This is the risk companies create when they treat suppliers as operational partners but not as extensions of their security perimeter, Centrella explains.
“Apple and Tesla may have strong defenses of their own, but once critical designs and manufacturing data are handed to another company, their security depends on controls they do not directly manage, “ he says.
Supply-chain security concerns
Cybernews further found references to Pegatron, Foxconn, and Qualcomm in the text file – key companies in Apple's manufacturing supply chain – although there is no evidence that the companies have been compromised.
Tata Electronics currently accounts for roughly a third of Apple's iPhone production in India, with Foxconn making up the rest, according to Reuters.
Based in India, the Tata Group and its extensive number of subsidiaries – including its electronics and semiconductor manufacturing arm – serve as a primary contract manufacturer and component supplier for Apple and Tesla. Heavily focused on iPhones, Tata Electronics supplies Apple with iPhone back panels, metallic enclosures, circuit board parts, and fully assembled devices, according to Reuters.
Tata Electronics also became an official Tesla supplier in 2025, supplying the Musk-owned brand with semiconductor chips, circuit board assemblies for Tesla battery management systems, vehicle motor controller units and door-control mechanisms.
“Tata keeps showing up in these conversations because it sits in the middle of so many high-value relationships,” Nick Tausek, lead security automation architect at Swimlane, tells Cybernews.
“Apple and Tesla are the names that grab attention, but Tata is the connective tissue that makes their operations move. If component documents or supplier details were exposed, attackers may not need to breach Apple or Tesla directly. They can study the relationships around them instead,” he says.
Tausek also believes that the damage from the Tata attack could spread if attackers manipulate the stolen data.
“Fraud attempts get more believable, and vendor impersonation gets easier. Internal teams are forced to sort through what was exposed while the business keeps moving,” he adds.
Tata Group’s growing cyber headaches
If the Tata name sounds familiar, another Tata Group subsidiary, Tata Consultancy Services (TSC), was identified as the third-party IT services vendor whose employees were compromised in a sophisticated social engineering attack tied to the Scattered Spider ransomware group last spring.

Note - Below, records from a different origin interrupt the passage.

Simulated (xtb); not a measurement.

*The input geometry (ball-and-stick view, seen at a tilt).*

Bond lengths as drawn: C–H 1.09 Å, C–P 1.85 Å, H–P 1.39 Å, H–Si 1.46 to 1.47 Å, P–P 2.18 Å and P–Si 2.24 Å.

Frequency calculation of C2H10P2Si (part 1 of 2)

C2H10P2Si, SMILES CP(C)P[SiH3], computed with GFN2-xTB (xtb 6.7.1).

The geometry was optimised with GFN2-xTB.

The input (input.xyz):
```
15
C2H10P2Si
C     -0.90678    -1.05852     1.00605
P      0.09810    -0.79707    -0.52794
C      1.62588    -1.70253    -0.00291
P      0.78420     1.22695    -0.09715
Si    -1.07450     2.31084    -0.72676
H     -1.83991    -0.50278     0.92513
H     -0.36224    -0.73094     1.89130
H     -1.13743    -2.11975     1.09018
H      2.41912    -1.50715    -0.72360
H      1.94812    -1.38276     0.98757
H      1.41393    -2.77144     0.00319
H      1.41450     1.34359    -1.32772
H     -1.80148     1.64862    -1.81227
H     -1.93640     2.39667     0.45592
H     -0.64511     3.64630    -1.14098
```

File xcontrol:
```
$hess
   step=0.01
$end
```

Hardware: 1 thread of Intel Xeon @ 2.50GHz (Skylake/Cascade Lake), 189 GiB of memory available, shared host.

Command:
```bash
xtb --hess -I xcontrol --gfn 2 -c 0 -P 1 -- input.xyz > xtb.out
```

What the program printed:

The attack led to a widely covered, months-long breach of British retailer Marks & Spencer, costing the company $400 million in lost revenue, while TCS, not surprisingly, was eventually fired as the retailer’s IT help desk vendor.
Additionally, a devastating cyberattack on Tata Motors, the parent company of Jaguar Land Rover (JLR) and another Tata Group subsidiary, forced a complete standstill at the high-end automaker’s UK production facilities last August.
Also carried out by the Scattered Lapsus Hunters hacker collective, the six-week shut down was said to have cost JLR an estimated $68 million per week.
Meanwhile, World Leaks, whose biggest attack claim in 2026 was the Nike footwear and apparel brand in January, was launched in early 2025 and is widely believed to be a rebrand of the notorious Hunter’s International ransomware cartel.